Dear DePauw Community:
I recently had the privilege of giving a talk as part of the “American Whiteness: Power and Pedagogy in the Liberal Arts” series on your campus. My visit put me in touch with some amazing students, many faculty members and with the coordinators of your innovative Green Dot campaign. Since that time I’ve been following the events and conversation you’ve been having on campus. I applaud your community focusing on these difficult conversations, but I remind you that these conversations are difficult, and as such they require us to take risks and to sit in our pain for longer than we are comfortable. I encourage you all to listen carefully to the voices of students of color during these conversations without retreating to the safety of whiteness.
The safety of whiteness sounds like this: “Yeah, Black Lives matter, but really all lives matter…The problem is that we should be stop making this all about race and just make it about the content of a person’s character…Are you sure the campus police cuffed those guys because they were Black men? Maybe it was because they didn’t recognize them…Hey, I’m not prejudiced. I’m not the problem. It’s those racist whites that are the problem. It’s the outside agitators that are the problem…it’s all good here.”
Dear white people, when we respond in these ways, the lives of people of color fall out of the conversation. Colorblind responses that shift the conversation erase the ground upon which people of color stand, by folding their unique historical experiences into a generalized conversation about humanity. “Let’s just talk about people!” But, really, which people are we talking about? Do you have the courage to keep the focus on Black and brown bodies without erasing them in a sea of colorless humanity? Can you keep the conversation focused on injustice without it boomeranging back to your conversations about the friends of color you have, evidence of your goodness or how you’ve had similar experiences?
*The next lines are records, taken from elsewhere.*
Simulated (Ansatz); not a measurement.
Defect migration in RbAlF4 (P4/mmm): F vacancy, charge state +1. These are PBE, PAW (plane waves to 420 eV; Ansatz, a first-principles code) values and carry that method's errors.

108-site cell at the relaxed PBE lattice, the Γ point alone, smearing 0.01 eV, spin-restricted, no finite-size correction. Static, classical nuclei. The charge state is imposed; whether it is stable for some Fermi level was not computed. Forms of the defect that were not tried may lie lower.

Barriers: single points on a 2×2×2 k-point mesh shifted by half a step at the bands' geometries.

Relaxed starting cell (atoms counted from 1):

The journey to white privilege awareness requires an acute ear, patience, compassion, risk taking and the courage to say stupid stuff and move on. It requires getting out of your comfort zones.
On October 27th and 28th Dr. Peggy McIntosh will be giving two talks on white privilege awareness on your campus. If you are looking for an accessible place to begin this conversation, I encourage you to attend.
I wish you strength and courage during these conversations.